Hamish learns he is a Speaker, one in a centuries-long tradition of rare individuals who have the ability to talk with animals, and who emerge when the world is confronted by extraordinary crises. But Hamish doesn’t know what crisis he has been called to address, and not even the animals he speaks to have the answers for him.
At the same time Hamish discovers his new power, he finds that the world around him is bigger and messier than he could have imagined. In his own Brooklyn neighborhood, he encounters a ring of human traffickers. Desperate to free a Russian girl from their grasp, he realizes that Speaker or not, he has a lot to learn.
Speaker is a coming-of-age story about overcoming grief and letting go. It is the story of how a boy begins to become a man. But it is also an adventure, filled with foul-mouthed birds, dim-witted dogs, an international cast of characters, and a mysterious panther who lurks in Brooklyn’s Prospect Park.
Thank you to author Peter Wallace for providing me with a copy of Speaker in exchange for this honest review.
The basic idea behind Speaker is simple. A young man, Hamish, learns that he has the ability to communicate with all animals. He has a real life super power! The question really is, how is he going to use it?
I read a lot of comic books so I know a good bit about super powers and books about super powers. I think one of the biggest keys to writing a successful super power book is to properly match the hero with a villain. The powers need to fit the crime and vice versa.

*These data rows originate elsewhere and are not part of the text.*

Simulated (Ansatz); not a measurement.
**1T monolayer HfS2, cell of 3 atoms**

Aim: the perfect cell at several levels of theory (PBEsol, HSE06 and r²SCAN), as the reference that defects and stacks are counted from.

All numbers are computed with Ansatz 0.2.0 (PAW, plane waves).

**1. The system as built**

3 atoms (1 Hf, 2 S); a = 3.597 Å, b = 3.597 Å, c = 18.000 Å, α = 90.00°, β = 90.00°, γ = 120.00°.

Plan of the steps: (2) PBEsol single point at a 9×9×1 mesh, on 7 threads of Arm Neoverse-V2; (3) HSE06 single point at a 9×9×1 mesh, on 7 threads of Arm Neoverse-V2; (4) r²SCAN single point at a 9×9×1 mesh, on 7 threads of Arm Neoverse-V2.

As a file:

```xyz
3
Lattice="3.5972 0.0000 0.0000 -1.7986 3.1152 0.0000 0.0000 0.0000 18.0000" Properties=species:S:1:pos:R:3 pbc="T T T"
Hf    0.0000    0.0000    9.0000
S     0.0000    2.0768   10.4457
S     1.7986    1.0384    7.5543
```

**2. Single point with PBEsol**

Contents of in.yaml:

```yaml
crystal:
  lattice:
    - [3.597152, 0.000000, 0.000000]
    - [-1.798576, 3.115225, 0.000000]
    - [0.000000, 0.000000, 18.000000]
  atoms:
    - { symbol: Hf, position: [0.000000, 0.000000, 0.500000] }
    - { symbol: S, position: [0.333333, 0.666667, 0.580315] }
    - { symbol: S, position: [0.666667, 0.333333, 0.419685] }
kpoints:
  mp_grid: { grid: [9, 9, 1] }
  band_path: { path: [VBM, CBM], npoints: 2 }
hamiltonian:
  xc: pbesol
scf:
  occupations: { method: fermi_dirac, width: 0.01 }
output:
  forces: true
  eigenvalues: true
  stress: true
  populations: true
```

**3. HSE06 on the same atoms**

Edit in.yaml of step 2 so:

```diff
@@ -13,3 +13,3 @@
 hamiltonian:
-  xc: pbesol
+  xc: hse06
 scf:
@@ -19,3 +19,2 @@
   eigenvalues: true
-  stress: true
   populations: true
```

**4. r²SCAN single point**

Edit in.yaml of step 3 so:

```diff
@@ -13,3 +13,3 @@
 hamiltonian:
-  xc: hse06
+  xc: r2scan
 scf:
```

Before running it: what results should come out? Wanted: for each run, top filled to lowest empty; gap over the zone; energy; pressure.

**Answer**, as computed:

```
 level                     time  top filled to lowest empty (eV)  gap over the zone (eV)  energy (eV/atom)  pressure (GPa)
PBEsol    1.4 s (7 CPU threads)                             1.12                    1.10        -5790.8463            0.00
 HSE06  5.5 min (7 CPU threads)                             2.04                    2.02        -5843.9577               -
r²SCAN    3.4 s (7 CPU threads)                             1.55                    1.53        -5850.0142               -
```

For instance, you wouldn't place the entirety of The Avengers against a small time drug dealer. That's an uneven and therefore uninteresting match. Similarly, you wouldn't want to read about fresh young Spiderman trying to bring down Galactus all by himself. He'd be anhiliated, also an uninteresting match. But you also want the powers to make sense with a villain. Aquaman needs water based conflicts to solve, for example.
So here we have Hamish, a boy of about 15 years of age who seems to have lived a pretty sheltered life up until this point. He has very little knowledge of the world outside the small town he grew up in. Having to move to Brooklyn is the biggest disruption he's ever known and the biggest city he's ever seen.
This means that maybe, Hamish is in way over his head when he tries to take on an international child sex trafficking ring led by bad guy of all trades who only does the whole human trafficking thing as a side hustle and for personal kicks. This is a real bad dude. This is at least a Defenders level threat. Not a conflict for a young boy who can talk to animals.
What does talking to animals have to do with child sex trafficking you might ask? Well, I had the same question and never got a satisfactory answer. The whole book I kept waiting for his power to somehow make sense with this threat but it never clicks into place. Even how he uses his power at the climax seemed a bit of a reach.
If this bad guy had been trafficking illegal exotic pets, that would have made a lot more sense. Instead we get an odd plot wherein a 15 year old somehow meets a young sex slave and gets involved in some way bigger than he can handle problems.
Hamish never seems to understand the scope of this crime syndicate. He's a child, all he can worry about is his new friend. He doesn't understand that law enforcement can't risk an entire case just for one victim and that he's a disruption to traditional law and order.
Hamish wants to cut off the head of this organization, think that means it'll die, but he doesn't see that any other bad guy will just take his place. This goes way deeper than that.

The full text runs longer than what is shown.